In MySQL, don’t use “utf8”, use “utf8mb4” (2016)

[+] chrismorgan|7 years ago|reply

Possibly my favourite thing about the rise of emoji is that they’re not Basic Multilingual Plane, and so stupid hacks like MySQL’s utf8 character set (I seriously don’t know why anyone ever thought it was a good idea in 2002–2004) are now obviously insufficient for full Unicode support, and enough people care about them that adoption of this basic level of Unicode is driven, and so non-English speakers are inadvertently helped.

The next hurdle is to convince people that extended grapheme clusters are the smallest divisible unit, and that just like slicing at the byte level is insufficient if you’re doing UTF-8, slicing at the code point level is insufficient. Basically, strings should just be treated as opaque data in almost all places.

[+] chrismorgan|7 years ago|reply

While I’m contemplating why people might have thought utf8mb3 was wise in 2004, I’ll ask a similar question that I’d love to know the answer to, of events from my early childhood: why did UTF-16 gain popularity? I get UCS-2 existing, but once it became evident it wasn’t enough, why make UTF-16 and ruin Unicode with surrogate pairs (which still cause trouble today, leading to things like WTF-8 to make it possible for web browsers to abandon their UTF-16/UCS-2 mess in favour of almost-UTF-8)? UTF-8 was around by early 1993, while UTF-16 was developed several years later and seems fairly obviously the worst of both worlds—twice as large for normal text, ASCII-incompatible, and not even a fixed-width encoding, the only thing it almost had over UTF-8. The only thing it had going for it was that it was roughly compatible with UCS-2; but was UCS-2 that popular at the time?

(Concerning UCS-2, hindsight says it should have been obvious 65,536 code points was going to be insufficient, but I’ll overlook that as an easy mistake to make; that part is better documented than the rise of UTF-16.)

Possibly the most helpful description I have is from https://en.wikipedia.org/wiki/UTF-16#History, but even that doesn’t explain why it became popular. Why did Java adopt it, Windows, browsers, &c.? Why?

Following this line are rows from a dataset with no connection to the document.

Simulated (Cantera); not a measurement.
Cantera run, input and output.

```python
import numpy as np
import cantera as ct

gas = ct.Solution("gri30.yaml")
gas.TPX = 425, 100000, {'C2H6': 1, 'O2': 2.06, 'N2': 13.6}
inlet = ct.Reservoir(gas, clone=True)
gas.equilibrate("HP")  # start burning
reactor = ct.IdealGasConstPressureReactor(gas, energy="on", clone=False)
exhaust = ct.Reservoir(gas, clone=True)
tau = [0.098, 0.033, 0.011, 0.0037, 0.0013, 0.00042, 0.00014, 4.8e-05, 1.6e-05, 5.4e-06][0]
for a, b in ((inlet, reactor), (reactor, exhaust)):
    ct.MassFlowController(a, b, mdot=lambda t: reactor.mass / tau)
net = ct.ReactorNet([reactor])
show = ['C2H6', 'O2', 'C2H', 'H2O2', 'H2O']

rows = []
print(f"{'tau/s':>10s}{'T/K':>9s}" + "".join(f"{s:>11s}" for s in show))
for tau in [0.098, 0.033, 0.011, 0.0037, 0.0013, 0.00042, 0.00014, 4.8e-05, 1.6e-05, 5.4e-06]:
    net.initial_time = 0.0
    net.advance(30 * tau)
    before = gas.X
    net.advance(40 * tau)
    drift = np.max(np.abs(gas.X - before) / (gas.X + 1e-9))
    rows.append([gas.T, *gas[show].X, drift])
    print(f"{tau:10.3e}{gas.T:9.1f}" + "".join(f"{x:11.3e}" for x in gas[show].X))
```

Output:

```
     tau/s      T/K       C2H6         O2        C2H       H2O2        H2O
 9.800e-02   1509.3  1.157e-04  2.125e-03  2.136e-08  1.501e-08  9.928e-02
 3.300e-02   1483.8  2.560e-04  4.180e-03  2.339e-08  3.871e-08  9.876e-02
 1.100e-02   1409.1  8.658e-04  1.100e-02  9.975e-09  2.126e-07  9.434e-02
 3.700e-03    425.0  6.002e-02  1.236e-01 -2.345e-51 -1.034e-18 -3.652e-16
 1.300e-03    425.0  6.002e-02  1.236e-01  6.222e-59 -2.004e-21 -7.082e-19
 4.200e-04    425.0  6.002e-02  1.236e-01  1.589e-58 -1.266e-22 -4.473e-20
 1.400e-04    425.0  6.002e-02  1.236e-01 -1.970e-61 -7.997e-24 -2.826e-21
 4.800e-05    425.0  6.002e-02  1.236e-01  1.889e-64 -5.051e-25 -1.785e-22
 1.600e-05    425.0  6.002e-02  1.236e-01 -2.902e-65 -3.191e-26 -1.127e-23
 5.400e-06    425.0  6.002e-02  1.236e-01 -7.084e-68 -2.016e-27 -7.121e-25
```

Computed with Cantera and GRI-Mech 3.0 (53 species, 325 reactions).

[+] philbarr|7 years ago|reply

> not Basic Multilingual Plane, and so stupid hacks like the utf8 character set (I seriously don’t know why anyone ever thought it was a good idea in 2004) are now obviously insufficient for full Unicode support

From [0]:

UTF-8 was designed with a much larger limit of 231 (2,147,483,648) code points (32,768 planes), and can encode 221 (2,097,152) code points (32 planes) even if limited to 4 bytes

What is wrong with UTF-8?

[0]: https://en.wikipedia.org/wiki/Plane_(Unicode)#Basic_Multilin...

[+] paidleaf|7 years ago|reply

> and so stupid hacks like MySQL’s utf8 character set (I seriously don’t know why anyone ever thought it was a good idea in 2002–2004) are now obviously insufficient for full Unicode support

If I had to guess, they did it for space and performance reasons so that their benchmark results are a tiny bit better than other RDBMs. They must've figured that their limited utf8 encoding was enough. And they reasoned the immediate benefits on benchmark tests outweighed future considerations.

I can't imagine any other reason for not implementing the utf-8 encoding completely and covering the unicode character set in its entirety.

[+] udp|7 years ago|reply

There’s nothing wrong with slicing at the byte level if you’re slicing with a delimiter like \n or “. UTF-8 sets high bits so continuation bytes never look like ASCII characters.

[+] unknown|7 years ago|reply

[deleted]

[+] freeone3000|7 years ago|reply

Combined emoji, such as 🇺🇸, are great for this as well! Things like also help - separating them out, even on spaces, breaks the emoji. We are really making progress towards proper processing.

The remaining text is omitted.